Thus, the keychain is what Ackermann calls an “intermediary object” standing in place of the student’s internalized experience.  This is what Ackermann calls “intelligent form-making, turning ideas into a tangible artifact”.  Of course, when there is something that becomes tangible, it can be shared.  It’s in these sharing moments that we as teachers and co-learners find ourselves with an opportunity to interface with the internal learning process of our students, gaining a window into how they construct knowledge and their emotional relationship to learning.  

2 Comments

Christa Flores

Thank you for this! I love this short but succinct intro to Ackerman’s mind. I want to address: “For example, if a student encounters a problem, and in turn expresses the belief that she can’t do it, how can we as teachers encourage her to challenge this fixed assumption? How can we allow her to explore different choices in response to frustration, and failure, and in turn, weigh the pros and cons of these choices?”

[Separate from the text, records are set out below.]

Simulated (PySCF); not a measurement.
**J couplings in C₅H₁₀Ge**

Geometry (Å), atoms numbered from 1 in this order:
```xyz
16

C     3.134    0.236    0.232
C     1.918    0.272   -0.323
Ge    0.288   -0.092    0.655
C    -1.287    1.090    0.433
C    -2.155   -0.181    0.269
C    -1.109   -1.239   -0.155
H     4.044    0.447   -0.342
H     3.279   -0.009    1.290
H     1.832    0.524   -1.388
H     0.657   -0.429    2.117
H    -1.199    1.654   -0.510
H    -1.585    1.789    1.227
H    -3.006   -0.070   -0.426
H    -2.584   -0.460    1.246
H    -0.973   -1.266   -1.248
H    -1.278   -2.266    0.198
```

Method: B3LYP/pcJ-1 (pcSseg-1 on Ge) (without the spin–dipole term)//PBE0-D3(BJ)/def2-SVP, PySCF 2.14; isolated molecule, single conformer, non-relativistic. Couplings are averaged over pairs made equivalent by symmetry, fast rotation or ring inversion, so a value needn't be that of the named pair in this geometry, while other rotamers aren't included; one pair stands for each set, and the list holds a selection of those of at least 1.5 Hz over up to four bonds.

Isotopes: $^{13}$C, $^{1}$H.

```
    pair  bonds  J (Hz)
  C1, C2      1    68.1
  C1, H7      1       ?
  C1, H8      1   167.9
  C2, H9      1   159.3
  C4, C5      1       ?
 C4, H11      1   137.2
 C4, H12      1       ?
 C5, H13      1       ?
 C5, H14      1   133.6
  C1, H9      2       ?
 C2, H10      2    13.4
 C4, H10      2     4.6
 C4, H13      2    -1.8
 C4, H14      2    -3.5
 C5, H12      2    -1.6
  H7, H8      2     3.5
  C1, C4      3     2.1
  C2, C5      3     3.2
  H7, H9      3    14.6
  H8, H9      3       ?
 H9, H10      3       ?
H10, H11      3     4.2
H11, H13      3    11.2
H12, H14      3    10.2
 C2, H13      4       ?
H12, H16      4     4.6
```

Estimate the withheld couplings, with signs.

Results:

I am hearing more of this kind of talk in the population of students I work with now. I think it comes with age. The question might be framed, how do we preserve a sense of audacity in all learners? as they seem to come armed with it as Kindergarteners!

Daniel Schermele

Thanks Christa! So great to get your feedback. I agree with the preservation of audacity and would add creativity to it too. I work with both middle and high schoolers, and I’m always stunned to see how much more creative the middle schoolers are than the high schoolers. I think it’s connected to audacity and willingness to risk being creative. I feel like it’s just beaten out of them as they make their way through school. Possibly it’s due to testing, but also policing from both educators and peers. It was Picasso who said “Every child is an artist. The problem is to remain an artist as we grow up”. I think we can switch artist to maker and the quote would still ring true.